To Make Things Grow: Digitising Archives at CBRL Amman

By Yasmin Fedda, Palestinian artist, filmmaker, cultural producer, and academic.

To Make Things Grow is a research-driven film project by Yasmin Fedda.

Deir Amr was a visionary 1940s Palestinian farm school, supporting children orphaned in the struggles against British occupation, run by the director’s great grandfather. This unique film weaves together official archives and personal memories to trace how land, family and community ripple through time. How do these ghosts haunt the remains, and survivors, of empire? With Palestine once again a land polluted by war, and home to thousands of war orphans, what lessons can we learn from the past?

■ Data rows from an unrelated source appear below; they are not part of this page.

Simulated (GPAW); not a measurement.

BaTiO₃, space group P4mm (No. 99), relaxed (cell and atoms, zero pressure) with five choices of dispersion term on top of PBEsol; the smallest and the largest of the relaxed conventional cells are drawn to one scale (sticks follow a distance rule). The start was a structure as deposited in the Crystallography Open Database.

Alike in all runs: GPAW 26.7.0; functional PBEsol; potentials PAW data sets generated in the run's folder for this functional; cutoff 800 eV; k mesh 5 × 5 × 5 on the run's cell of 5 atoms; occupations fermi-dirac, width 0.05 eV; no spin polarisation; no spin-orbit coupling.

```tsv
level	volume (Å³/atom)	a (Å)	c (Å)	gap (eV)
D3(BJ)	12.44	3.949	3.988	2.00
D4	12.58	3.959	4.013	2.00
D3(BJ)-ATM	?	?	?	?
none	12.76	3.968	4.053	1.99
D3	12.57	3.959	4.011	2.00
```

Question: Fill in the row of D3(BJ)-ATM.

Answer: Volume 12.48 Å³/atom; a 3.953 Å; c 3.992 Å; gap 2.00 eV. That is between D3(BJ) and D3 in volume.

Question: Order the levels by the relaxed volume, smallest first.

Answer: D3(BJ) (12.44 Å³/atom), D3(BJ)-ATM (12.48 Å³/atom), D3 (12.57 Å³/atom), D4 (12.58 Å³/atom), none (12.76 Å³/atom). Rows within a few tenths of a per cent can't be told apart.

Watching the digitisation process at The CBRL Amman Institute was really fascinating. The light, the camera, and the screen captured the colour balance card and the object in view, turning each image inadvertently into a still life. Eman Shahin, the Amman Library and Archives Officer, took great care and patience with all the materials I had brought in – photos, documents, old bank cheques, even reading glasses. In one old photo, there is my great-grandfather, a teacher from Hebron in a photograph at his first place of work, a school in Najaf, Iraq.  Eman turned it over to scan the back, wearing her white gloves, to find the stamp of the photographer which said he was both a photographer and false teeth assembler.  Her white gloves somehow resonated with this unexpected connection between dentistry and photography.

Another important object I brought in was the visitors book my great grandfather saved when he escaped from Deir Amr Farm School, which he ran until 1948. It was located west of Jerusalem. Still kept in a beautiful painted wooden box made by Palestinian fine artist and calligrapher Jamal Badran, the leatherbound book is embossed with the logo of the orphanage – a shovel, a plough, wheat, and a tree. The school became well known in the 1940s, and the comments in the book chronicle it’s story from its beginning until its expulsion  in 1948. As the pages were being photographed, I could imagine the voices in it. One inspired the title for this project: To make things grow; plants in the ground; ideas in the mind. Nothing is better than this’. Signed in 1942 their impression of the place is palpable. The book is full of comments from people visiting the project regionally and internationally.

Deir Amr was an agricultural school set up for children orphaned during the Arab revolt against  British occupation. Opened in 1941, it struggled at first to get the support and recognition from the authorities but the General Arab Orphan Committee of Palestine (Lajnat al-Yatim al-‘Arabiyya al-‘Amma) formed by Ahmad Samih Al Khalidi, persevered and succeeded in opening it. An article published last year in Jerusalem Story highlighted the story of the school. Many of the children were from rural areas across Palestine, from areas that suffered in the 1930s. It was a project of hope – that these children would return to their villages, with an education and knowledge of how to tend the land, a promise for the future of Palestine.  I am currently  doing research on this subject and making a film about it, and I contacted CBRL for digitising the wealth of archives and materials I have found that my great grandfather kept in Damascus, Syria where he lived after he was displaced from Palestine and until his death in 2010 at 100 years of age. Some objects were already safe with family members- for example the visitors book. But others were filed away in his flat in Damascus, which I managed to finally revisit after the fall of the regime. One treasured family object is the map he had on his wall, worn away from all the years it hung, it maps every village in Palestine. He had also kept his certificates, employment letters and pension documents from the time of the Mandate of Palestine. This collection of personal documents, and photos, is an insight into the long relationship between the UK and Palestine, a subject which I will also probe in this project.

Digitising archives such as these is invaluable for our understanding of the history of Palestine, the interlinked relationship between the UK and Palestine, and its long echoes into the present.

Yasmin Fedda is a Palestinian artist, filmmaker, cultural producer, and academic. Her award-winning films, including Ayouni, Queens of Syria, and Breadmakers, have screened at festivals and TV. Her work has earned BAFTA nominations and awards for Best Film, Director, and Prototype, and her work has exhibited in diverse venues. She has led multi-arts festivals and programmed events, and is currently a Senior Lecturer in Film at Queen Mary University of London.


The views expressed by our authors on the CBRL blog are not necessarily endorsed by CBRL but are commended as contributing to public debate.